School pilots course for pupils on black heritage
- Published
A project to teach pupils more about black heritage is being piloted in a school.
The six-week course is run by Sharon De Leonardis, the chief executive of SpectaculArts, at the Samuel Whitbread Academy in Shefford, Bedfordshire.
She said she created the programme, which is for pupils who have a black or mixed heritage, because "I couldn't see myself in the history I was taught".
Ms De Leonardis wanted to educate those students more about their roots.
She said that the course was for pupils who have a black or mixed heritage "so they can talk openly, without having to think they might be offending somebody else who does not look the same as them".
Rudo, a student, said: "To get a black woman, who we can see ourselves in, to teach us history that is maybe not taught in the national curriculum is good and will help us in the future."
Ms De Leonardis said there are many situations where history is taught from "one side" or is only "one part" of wider events.
She highlighted that Lewis Howard Latimer, who invented a method that produced carbon filaments for light bulbs in the 1880s, has never received the same level of recognition for contributing to the invention as Thomas Edison.

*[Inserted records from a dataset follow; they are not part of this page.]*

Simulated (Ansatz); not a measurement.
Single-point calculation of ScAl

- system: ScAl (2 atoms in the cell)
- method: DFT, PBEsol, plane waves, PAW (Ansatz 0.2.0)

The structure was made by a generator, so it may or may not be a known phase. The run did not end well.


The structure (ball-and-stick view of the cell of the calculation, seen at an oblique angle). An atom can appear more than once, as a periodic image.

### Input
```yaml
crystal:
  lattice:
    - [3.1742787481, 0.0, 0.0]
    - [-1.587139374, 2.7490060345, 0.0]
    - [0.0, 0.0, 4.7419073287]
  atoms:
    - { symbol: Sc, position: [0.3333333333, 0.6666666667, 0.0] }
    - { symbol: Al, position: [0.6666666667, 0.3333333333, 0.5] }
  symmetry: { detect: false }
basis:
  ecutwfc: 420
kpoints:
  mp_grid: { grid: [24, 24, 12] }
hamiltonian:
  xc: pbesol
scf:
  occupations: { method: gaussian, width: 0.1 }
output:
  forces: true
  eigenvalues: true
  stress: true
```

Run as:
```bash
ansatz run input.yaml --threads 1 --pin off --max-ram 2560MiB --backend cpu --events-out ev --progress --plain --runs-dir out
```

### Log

"If it was not for Latimer, it would just be a bauble," she said.
Ms De Leonardis added that there were "thousands of years of rich history" before slavery and "it is about unlocking our full potential for everybody".
She wants the next generation of students to really "understand where they came from".
"These students are now seeing themselves in history as creators," she said. "They are no longer seeing themselves as showing the black community is just from slavery."